Kaho Yu (Hong Kong)
1 – City University of Hong Kong
Kaho Yu
Kaho Albert Yu works primarily with computer graphics, animation and photography. His short animations have been screened and exhibited at international film festivals including Clermont-Ferrand International Short Film Festival, SIGGRAPH, International Short Film Festival Berlin, Montreal International Festival of New Cinema New Media, Hong Kong Independent Short Film and Video Festival (IFVA), etc.
Kaho is also a veteran technical director of the feature animation industry, with contributions to various Academy Award nominated animated films, including Shrek 2, Madagascar, Robots and the Ice Age series.
He is currently a faculty member of the School of Creative Media, City University of Hong Kong.
Abstract
In recent years, Cinematic Virtual Reality (CVR) has emerged as a particular form of narrative based VR. Unlike real time rendered VR, CVR only allows limited movements for the viewer, but it affords finer and visually more complex rendering of the virtual environments. While a new grammar for this medium is still evolving, one obvious challenge is in guiding the viewer to look where the filmmaker intended. Conventional cinematic techniques such as sound and visual cues have been adopted to direct the viewer’s attention. However, this dispersed viewer’s attention might suggest an unexplored territory for storytelling in VR.

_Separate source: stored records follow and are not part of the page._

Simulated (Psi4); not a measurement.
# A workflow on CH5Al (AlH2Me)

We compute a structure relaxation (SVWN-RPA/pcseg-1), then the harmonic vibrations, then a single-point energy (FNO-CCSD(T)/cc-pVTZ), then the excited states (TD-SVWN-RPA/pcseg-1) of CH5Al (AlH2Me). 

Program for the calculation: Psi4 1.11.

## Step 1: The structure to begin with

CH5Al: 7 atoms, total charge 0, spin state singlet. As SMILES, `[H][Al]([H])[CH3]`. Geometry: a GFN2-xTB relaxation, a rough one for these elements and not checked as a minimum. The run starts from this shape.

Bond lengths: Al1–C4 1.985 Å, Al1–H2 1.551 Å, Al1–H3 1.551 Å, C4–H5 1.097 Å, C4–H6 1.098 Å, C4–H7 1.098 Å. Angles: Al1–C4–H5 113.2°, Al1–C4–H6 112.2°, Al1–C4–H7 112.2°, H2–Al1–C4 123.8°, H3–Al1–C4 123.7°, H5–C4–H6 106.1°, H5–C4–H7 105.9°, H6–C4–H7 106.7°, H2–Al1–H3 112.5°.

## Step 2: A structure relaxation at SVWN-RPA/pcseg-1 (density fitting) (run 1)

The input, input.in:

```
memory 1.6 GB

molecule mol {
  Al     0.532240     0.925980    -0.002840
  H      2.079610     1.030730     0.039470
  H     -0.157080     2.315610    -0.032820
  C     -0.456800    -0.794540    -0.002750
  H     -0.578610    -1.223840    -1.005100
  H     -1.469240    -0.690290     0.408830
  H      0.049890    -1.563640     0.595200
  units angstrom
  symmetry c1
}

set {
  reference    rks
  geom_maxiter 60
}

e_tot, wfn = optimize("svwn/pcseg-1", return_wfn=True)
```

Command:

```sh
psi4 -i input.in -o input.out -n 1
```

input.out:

My current practice-led research explores how dispersed viewer’s attention could be used to navigate branching narratives through producing a creative work. The Library is an animated VR experience that reimagines Jorge Luis Borges’ Library of Babel. The viewer is not directed to any particular region in a scene, but the story progresses according to how the viewer’s gaze reacts to the narrative events that are organised both temporally and spatially, all the while without the viewer being aware of the gaze interaction mechanism. This paper presents some of the strategies that have emerged in the production of the creative work, which could lead to further explorations of a non-intrusive gaze directed interactive immersive cinema.